According to the global financial services firm, the case for a rate cut becomes even stronger considering the benign CPI outlook and a strengthened transmission mechanism (quarterly reset in small savings rate, MCLR).

“As a result, we expect RBI to cut repo rate by 25 bps in the April 5 policy (taking it to 6.5 per cent) and leave open the window for further rate easing,” Citigroup said in a research note.

The other factors responsible for an accommodative stance by the RBI are that the CPI target of 5 per cent by January – March 2017 looks “achievable”, growth remains sub-par as seen in the recent industrial sector data and monsoon is likely to be better.

However, the implementation of pay commission during 2016-17 could push up headline inflation by 40-50 bps.

“On balance, we expect central bank to reiterate its accommodative stance and set forth certain pre-conditions for further easing e.g. monsoon trends, MSP setting etc,” the report added.

The global brokerage however noted that the probability of a 50 bps cut is not more than 25 per cent as a deeper cut now could reduce the policy flexibility available to RBI once visibility improves on monsoon trends and the impact of pay commission becomes clearer.

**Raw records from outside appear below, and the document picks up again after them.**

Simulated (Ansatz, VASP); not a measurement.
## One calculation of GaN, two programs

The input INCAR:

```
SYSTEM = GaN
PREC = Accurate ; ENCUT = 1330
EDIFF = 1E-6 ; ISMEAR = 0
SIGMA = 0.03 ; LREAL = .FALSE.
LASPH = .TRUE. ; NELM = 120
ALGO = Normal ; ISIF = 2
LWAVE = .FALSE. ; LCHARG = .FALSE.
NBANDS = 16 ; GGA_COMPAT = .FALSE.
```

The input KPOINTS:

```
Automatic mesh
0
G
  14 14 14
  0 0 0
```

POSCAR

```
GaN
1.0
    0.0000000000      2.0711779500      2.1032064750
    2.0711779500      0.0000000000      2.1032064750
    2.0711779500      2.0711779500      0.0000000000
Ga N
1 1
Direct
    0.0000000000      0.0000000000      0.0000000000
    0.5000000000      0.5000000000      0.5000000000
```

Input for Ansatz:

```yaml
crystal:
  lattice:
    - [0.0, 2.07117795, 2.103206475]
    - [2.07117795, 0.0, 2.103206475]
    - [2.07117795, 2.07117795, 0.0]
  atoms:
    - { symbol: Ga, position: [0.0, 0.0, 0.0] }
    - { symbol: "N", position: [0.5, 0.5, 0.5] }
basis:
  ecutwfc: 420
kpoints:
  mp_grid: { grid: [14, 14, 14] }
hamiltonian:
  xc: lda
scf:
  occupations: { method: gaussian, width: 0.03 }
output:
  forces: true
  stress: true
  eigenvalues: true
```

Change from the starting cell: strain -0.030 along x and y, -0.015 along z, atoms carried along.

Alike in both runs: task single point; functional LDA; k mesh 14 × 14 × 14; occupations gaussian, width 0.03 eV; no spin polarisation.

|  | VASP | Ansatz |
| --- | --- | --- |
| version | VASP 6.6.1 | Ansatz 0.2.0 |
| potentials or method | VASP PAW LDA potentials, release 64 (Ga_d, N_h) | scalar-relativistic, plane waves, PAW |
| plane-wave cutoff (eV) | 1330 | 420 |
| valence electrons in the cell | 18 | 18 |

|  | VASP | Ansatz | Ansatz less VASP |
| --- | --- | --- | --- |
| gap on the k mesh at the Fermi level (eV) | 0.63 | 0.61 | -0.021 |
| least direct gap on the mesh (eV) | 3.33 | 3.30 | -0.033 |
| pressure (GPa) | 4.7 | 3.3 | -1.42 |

The declining inflation and negative industrial outlook have strengthened a case for RBI cutting interest rate in its first bi-monthly monetary policy for 2016-17 on April 5.

RBI Governor Raghuram Rajan on February 2, left the key interest rate unchanged citing inflation risks and growth concerns.

Rajan on March 12 said that government sticking to fiscal consolidation roadmap of reducing deficit to 3.5 per cent of the GDP in 2016-17 was comforting. On how that would feed into monetary policy, he had said “wait and see”.